So, this might be a bit out of season since Pumpkin flavored brews are typically released in Fall when we’re all eating pumpkin pie, but on a recent trip to Total Wine, I came across a couple of big bottles of the second release of Epic and DC Brau’s collaborative Imperial Pumpkin Porter, Fermentation Without Representation. While one of my two bottles will age for a while in my beer cupboard (perhaps as an incentive for X to do another Great Pumpkin Beerathon), I decided to crack open one and write up a long-due big bottle.
Now, I don’t particularly remember having this beer when it was released on tap, so it was likely a simple taste. I’m pretty excited to try it again in a more coherent state. I love pumpkin pie, Epic makes great beers, and imperial porters are right in my wheelhouse. The fact that DC Brau helped is putting me on edge in a similar way to those stereotypical gifts from your Aunt/Uncle — usually, you have to pretend you like it, but every-once-in-awhile, they knock it out of the park. Let’s hope for the latter.
Pour: It pours similar to what you’d expect in an imperial porter, black with a nice creme colored head. Nothing to suspect something interesting is lurking within…
Aroma: BOOM! There’s the pumpkin spice, but to be honest, it’s there but not as over-bearing as some of the more pumpkin-y porters out there. For me, this is a good thing. Other than the spice, I don’t pick up much aside from a touch of the typical-boozy smell of porters.
Taste: I think it’s pretty interesting and a good change from the normal or bourbon-barrel porters that I usually drink. The flavor range goes from boozy-porter to an interesting little bit of pumpkin and ends with a bit of a sort of gritty coffee bitterness in the throat. Now, akin to the aroma, the taste isn’t overwhelmed by pumpkin like the bigger pumpkin beers.
Body: Fermentation Without Representation still has the body of a porter; it has a medium thickness that lightly coats your mouth and throat for a few seconds but then clears out.

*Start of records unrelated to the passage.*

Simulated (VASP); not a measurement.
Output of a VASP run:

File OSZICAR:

All in all, I think this is a decent pumpkin beer, especially if you don’t want to feel like you’re drinking pumpkin pie filling. It’s good, but I don’t think it’s the absolute best pumpkin beer out there — just a good starter beer to get yourself used to the flavoring. If you come across it, it may be worth socking one away for a year, but I can’t make promises about how it’ll be until next year.
Till then, it’s good
I’m becoming a big fan of Epic Brewing so when I saw this bottle I just had to try it. The Hopulent is an IPA that Epic is changing throughout the season. They are changing the grain bill and they are doing everything over the top, lots of hops and lots of malt.
This particular Hopulent was the Release #13. Epic has a website describing when each beer was brewed and which ingredients were used. The #13 was brewed on February 13, 2011 using Premium Briess Two Row with a nearly equal amount of Ultra Premium Maris Otter as the base malts. Briess Munich Malt and Weyermann CaraMunich finish off the bill nicely. Next the hops:
In the Boil: Columbus, Chinook, Centennial, Simcoe and more Simcoe. The Dry Hops: Chinook and Centennial. (Now us homebrewers need to figure out how to clone this one) This grain bill resulted in an 8.4% ABV beer.
The pour was light and cloudy with a very small white head. The aroma was exactly what I like in an IPA: very sweet hops and lots of them. The taste followed the aroma with very sweet hops upfront, but then a solid malty middle and a slightly bitter finish created a beautifully balanced big beer.
Now unfortunately this is a limited release beer and I’m not sure how many are around, but if you can find one definitely try it. This was an awesome beer!
I really can’t remember whether I picked this beer up at Whole Foods on P St NW or D’vines on 14th NW, and I wish I did because I want another. No matter where it was purchased, I remember thinking that I had heard good things about Epic and couldn’t pass up a quasi-special edition imperial IPA.
Based on previous reviews, I feel that readers have gotten to know my tastes pretty well; when it comes to IPAs, I prefer ones that have a good balance between the floral/citrus and bitterness – even if one hits you up front and the other follows. Even though the Epic Imperial IPA was a bit on the sweeter side, it did not disappoint, and I honestly think it’s one of the better tasting IPAs I’ve ever had. Thankfully, I decided to save this big bottle to share with a fellow J Streeter (Pyzocha) who also agreed that this beer is stellar.
The beer is a cloudy yellow color with a nice white head, and it has a nice floral sweet smell. The taste is absolutely divine – a nice floral sweetness with a touch of citrus that is followed with just enough bitterness to clean the palette. The beer’s body was creamy, full of flavor and had a small aftertaste.
All in all, get it! And tell me where you find it, so I can get some more…
I saw the Brainless on Peaches at Whole Foods on P St (where else?), and felt like it deserved my attention. I guess I have a sweet spot for fruity beers. Maybe it’s from all the Mike’s Hard Lemonade I drank in college (I know, just thinking about it makes me want to vomit… please don’t think less of me).
The Brainless on Peaches looks almost identical to the regular Brainless, but that’s definitely where it ends. The color is a nice pale gold, which you would expect from a Belgian ale. I expected a peach aroma, but it was really just oak and cloves. It was like an oak aged Belgian, no peaches in the aroma (that my primitive nose could find). The taste is where the peaches were. The beer starts off with a gentle wheat flavor, but quickly dives into the peaches. It’s very sweet in the middle. The mouthfeel is kinda soft, actually, which I’m going to attribute to the oak aging. The finish is sweet, but not overwhelming.
All in all, it’s almost exactly what I expected. Sweet, but not too sweet. If you see it around, feel free to grab it. You don’t need to jump out of your chair and race out now, though.